A new test is coming for some Naperville teachers, but the grade won't count just yet.

Roughly 30 teachers at 12 schools in Naperville Unit District 203 will be evaluated next school year based partially on student growth as the district tests how to officially incorporate pupil performance into educator reviews beginning in 2016-17.

Since it is only a test of a future evaluation procedure, how the teachers fare in terms of student performance won't factor into their real reviews next year.

"It doesn't have any ramifications right now other than we want to experiment with it and we want to make sure we get it right," said Mark Bailey, president of the Naperville Unit Education Association. "We want to make sure the system that's in place is fair to students, number one, and also fair to the staff."

The test will help determine what works for teachers and students as District 203 moves to meet a state deadline that requires student performance to be considered as part of teacher evaluations beginning in two years.

"We're looking to get feedback on implementing this according to the law - how we think this will impact teaching and learning," Deputy Superintendent Kaine Osburn said.

The test will help choose the assessments students will take to measure their growth and the way targets should be set to quantify what counts as an acceptable amount of progress, Osburn said.

In one model of setting growth targets, teachers and their reviewers will work together to determine the benchmarks, and in another, statistical analysis will be used. The district has entered into a $68,000 agreement with Rosemont-based Educational Consultants & Research Associates for help developing best practices for both target-setting models.

"Part of the concern for teachers is not taking just a snapshot, in other words a high-stakes test that's just given once a year or twice a year that is going to supposedly encapsulate what a student has learned," said Bailey, the teachers union president. "True growth in a student should be an ongoing process and an ongoing assessment."

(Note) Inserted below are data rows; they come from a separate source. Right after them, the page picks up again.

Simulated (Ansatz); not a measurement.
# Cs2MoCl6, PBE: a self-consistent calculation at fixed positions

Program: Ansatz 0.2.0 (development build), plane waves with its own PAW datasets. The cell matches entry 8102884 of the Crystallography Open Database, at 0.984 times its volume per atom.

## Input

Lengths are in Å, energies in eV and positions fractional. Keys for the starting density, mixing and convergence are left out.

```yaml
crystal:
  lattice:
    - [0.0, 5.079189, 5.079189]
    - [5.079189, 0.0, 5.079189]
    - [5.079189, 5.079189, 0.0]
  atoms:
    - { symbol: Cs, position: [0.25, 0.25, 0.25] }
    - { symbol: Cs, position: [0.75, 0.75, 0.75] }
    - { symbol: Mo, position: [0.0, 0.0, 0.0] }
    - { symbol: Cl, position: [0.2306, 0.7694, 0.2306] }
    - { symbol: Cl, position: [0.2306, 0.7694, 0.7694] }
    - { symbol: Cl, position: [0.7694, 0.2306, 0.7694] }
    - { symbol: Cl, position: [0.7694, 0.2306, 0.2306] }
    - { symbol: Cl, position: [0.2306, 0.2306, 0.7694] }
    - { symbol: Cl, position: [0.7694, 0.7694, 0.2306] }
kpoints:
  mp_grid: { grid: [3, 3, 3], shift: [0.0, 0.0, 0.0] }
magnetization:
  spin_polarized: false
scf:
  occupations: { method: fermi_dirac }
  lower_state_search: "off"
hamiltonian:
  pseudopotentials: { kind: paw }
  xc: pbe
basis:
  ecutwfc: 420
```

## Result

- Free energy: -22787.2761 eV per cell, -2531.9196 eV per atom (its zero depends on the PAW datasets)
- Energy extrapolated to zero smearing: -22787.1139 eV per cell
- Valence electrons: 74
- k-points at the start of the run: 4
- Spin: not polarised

Teachers currently are evaluated 100 percent based on observation and evaluation of their practice in the classroom, as judged by a principal, assistant principal or instructional coordinator for their department, Osburn said. They can fall into categories of excellent, proficient, needs improvement or unsatisfactory, using a scale the district adopted two years ago.

Observation of teacher practice will continue to factor into educator assessments, and the test next year will help a committee of teachers and administrators determine the weight each component should have in the future. Osburn said the weighting will default to 50 percent observation of teacher practice and 50 percent student growth if teachers and administrators cannot agree on a different balance.

Bailey said the committee has been working collaboratively, striving to find the best way to implement the required changes.

"Everyone wants to get it right," Bailey said. "We want to get it right more for the students than for anybody else."

Even when student growth factors officially into teacher reviews, Bailey said this won't be a huge departure from the norms in the district, as student learning always has been a significant factor in what makes a successful teacher.

"If students weren't progressing when you were teaching before, certainly there were going to be discussions about teacher performance," Bailey said.

Ratings on performance reviews are important because they determine a teacher's place on the retention list that is used if the district needs to conduct layoffs. Next year for the first time, reviews in District 203 will be documented using a $53,000 yearlong subscription to an online system called TalentEd.

"That will streamline the process of teacher evaluation. Right now it's all paper, essentially, and this will be automated electronically," Osburn said. "The reason that's so important is that now we'll be able to focus on the actual human interaction that's essential to teacher evaluation being successful."